Optimal/minimum block size?

Ivan Shapovalov

unread,

Jun 12, 2021, 3:51:08 AM6/12/21

to s3...@googlegroups.com

Hello,

does s3ql have any practical/recommended limits on amount of blocks in
a single filesystem? In other words, if I have, say, 10 TiB of data,
what would be the minimum recommended block size?

My use-case (for this specific filesystem) is storing consolidated
Macrium Reflect backups — a large disk image which is updated in place
daily. If I'm using a large block size (say, 100 or 500 MiB), this
basically causes the entire disk image to be retransmitted almost
entirely every time it is changed.

Can this be made to work at all?

--
Ivan Shapovalov / intelfx /

signature.asc

Daniel Jagszent

unread,

Jun 14, 2021, 8:29:52 PM6/14/21

to s3...@googlegroups.com

Hello intelfx,

There is a theoretical limit of 2⁶⁴ blocks because that is the limit that sqlite imposes. Before you get there your database size gets probably "too big to handle".
10 TiB of data with big files in the file system isn't that much that you need to worry about the database size. I have file systems for Bareos backups ranging from 5 TiB to 20 TiB. They have a maximum block size of 300 MiB because I feared that the database size would become unhandleable big. That fear was unwarranted. The database size is < 10 MiB (uncompressed). If I would redo these file systems I would probably choose a smaller maximum block size of 25 MiB to better utilize the CPU cores.

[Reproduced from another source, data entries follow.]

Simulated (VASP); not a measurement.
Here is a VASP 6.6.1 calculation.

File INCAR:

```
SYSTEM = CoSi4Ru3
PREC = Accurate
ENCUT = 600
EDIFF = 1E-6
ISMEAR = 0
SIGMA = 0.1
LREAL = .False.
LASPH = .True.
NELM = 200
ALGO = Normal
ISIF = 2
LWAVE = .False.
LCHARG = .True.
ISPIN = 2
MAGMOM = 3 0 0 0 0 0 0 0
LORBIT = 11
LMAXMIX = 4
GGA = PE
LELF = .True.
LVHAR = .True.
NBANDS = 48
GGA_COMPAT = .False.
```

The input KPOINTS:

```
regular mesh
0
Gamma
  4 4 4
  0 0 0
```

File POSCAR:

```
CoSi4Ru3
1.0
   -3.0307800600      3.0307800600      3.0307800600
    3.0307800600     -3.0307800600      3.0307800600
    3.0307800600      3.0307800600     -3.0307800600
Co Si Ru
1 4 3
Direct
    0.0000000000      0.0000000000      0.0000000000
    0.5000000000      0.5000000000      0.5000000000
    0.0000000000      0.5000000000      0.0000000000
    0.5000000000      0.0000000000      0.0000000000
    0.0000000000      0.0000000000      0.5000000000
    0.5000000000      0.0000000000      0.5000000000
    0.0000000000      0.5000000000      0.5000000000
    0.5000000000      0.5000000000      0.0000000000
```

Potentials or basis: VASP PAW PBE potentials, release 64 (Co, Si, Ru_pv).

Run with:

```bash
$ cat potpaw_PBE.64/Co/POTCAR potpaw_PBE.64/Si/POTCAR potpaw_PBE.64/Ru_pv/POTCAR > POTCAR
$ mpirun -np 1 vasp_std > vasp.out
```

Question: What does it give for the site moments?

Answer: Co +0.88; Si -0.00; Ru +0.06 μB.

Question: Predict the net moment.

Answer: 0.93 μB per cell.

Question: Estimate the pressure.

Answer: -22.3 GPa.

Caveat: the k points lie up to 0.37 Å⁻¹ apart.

For your use case (only small blocks of a big file change) lowering the maximum block size to 1 MiB to 5 MiB would be better. I guess this would make a database size (uncompressed) of ~ 1 GiB. I probably would not go below 1 MiB.

signature.asc

Ivan Shapovalov

unread,

Jun 22, 2021, 4:29:24 AM6/22/21

to Daniel Jagszent, s3...@googlegroups.com

On 2021-06-15 at 02:29 +0200, Daniel Jagszent wrote:
> Hello intelfx,
>
> > does s3ql have any practical/recommended limits on amount of blocks
> > in
> > a single filesystem? In other words, if I have, say, 10 TiB of
> > data,
> > what would be the minimum recommended block size?
> >
> > My use-case (for this specific filesystem) is storing consolidated
> > Macrium Reflect backups — a large disk image which is updated in
> > place
> > daily. If I'm using a large block size (say, 100 or 500 MiB), this
> > basically causes the entire disk image to be retransmitted almost
> > entirely every time it is changed.
> >
> > Can this be made to work at all?

> There is a theoretical limit of 2^64 blocks because that is the limit
> that sqlite <https://sqlite.org/limits.html> imposes. Before you get

> there your database size gets probably "too big to handle".
> 10 TiB of data with big files in the file system isn't that much that
> you need to worry about the database size. I have file systems for
> Bareos backups ranging from 5 TiB to 20 TiB. They have a maximum
> block
> size of 300 MiB because I feared that the database size would become
> unhandleable big. That fear was unwarranted. The database size is <
> 10
> MiB (uncompressed). If I would redo these file systems I would
> probably
> choose a smaller maximum block size of 25 MiB to better utilize the
> CPU
> cores.
>
> For your use case (only small blocks of a big file change) lowering
> the
> maximum block size to 1 MiB to 5 MiB would be better. I guess this
> would
> make a database size (uncompressed) of ~ 1 GiB. I probably would not
> go
> below 1 MiB.
>

Thanks.

I tried with 10 MiB block size and this made s3ql to re-upload 300 GiB
when just 30 were changed this particular day. I'm now trying with 1
MiB; interestingly, it doesn't seem to affect multithreaded upload
speed too much.

I'm also worried about the s3ql block cache. If I'm going to use s3ql
in this setup at all, no matter the block size, it means I'll be
writing 1 TB of data daily(!) to the SSD that holds the block cache.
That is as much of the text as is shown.